CMA CGM’s second quarter net income jumped to $268 million from $169 million a year ago, mainly because of the sale of a large minority stake in its ports unit.
This pushed the world’s third-largest container carrier to a first half profit of $364 million, compared with a $79 million loss in the same period in 2012.
The restructuring of the French carrier’s ports business, including the $400 million euro ($532 million) sale of a 49 percent stake in Terminal Link to China Merchants Holdings, accounted for $249 million of the second quarter profit.
Revenue declined 2.4 percent year-over-year to $4 billion from $4.1 billion as a 6.9 percent increase in traffic to 2.9 million 20-foot-equivalent-unit containers was outweighed by an 8.6 percent fall in average freight rates.
Consolidated earnings before interest and tax grew 7 percent year-over-year to $418 million, but excluding one-off items including the Terminal Link disposal, core earnings declined to $172 million from $380 million.
The Marseilles-based carrier said it continued to strengthen its balance sheet by reducing net debt to $3.8 billion as of June 30, a decrease of $385 million since March 31, and increasing equity during the quarter by $363 million to $4.8 billion.
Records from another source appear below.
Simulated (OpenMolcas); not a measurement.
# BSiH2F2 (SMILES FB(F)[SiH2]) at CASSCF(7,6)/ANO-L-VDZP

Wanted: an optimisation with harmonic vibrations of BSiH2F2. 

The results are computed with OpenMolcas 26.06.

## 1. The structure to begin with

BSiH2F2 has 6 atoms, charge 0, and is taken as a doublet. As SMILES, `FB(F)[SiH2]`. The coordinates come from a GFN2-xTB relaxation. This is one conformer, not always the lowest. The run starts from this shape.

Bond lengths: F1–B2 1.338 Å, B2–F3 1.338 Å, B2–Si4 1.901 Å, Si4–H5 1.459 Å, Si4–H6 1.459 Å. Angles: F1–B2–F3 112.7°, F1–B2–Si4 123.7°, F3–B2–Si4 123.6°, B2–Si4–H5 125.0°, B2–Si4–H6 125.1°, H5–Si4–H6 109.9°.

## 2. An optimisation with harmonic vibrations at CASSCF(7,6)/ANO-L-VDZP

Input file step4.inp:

CMA CGM said its third quarter operating performance will benefit from ongoing cost discipline and higher freight rates.
“In today’s still volatile operating environment, the group confirms that, thanks to its strong fundamentals and strategy, it expects to report for 2013 a profit commensurate with its 2012 performance.”
CMA CGM swung to a $361 million net profit in 2012 from a $5 million loss in 2011.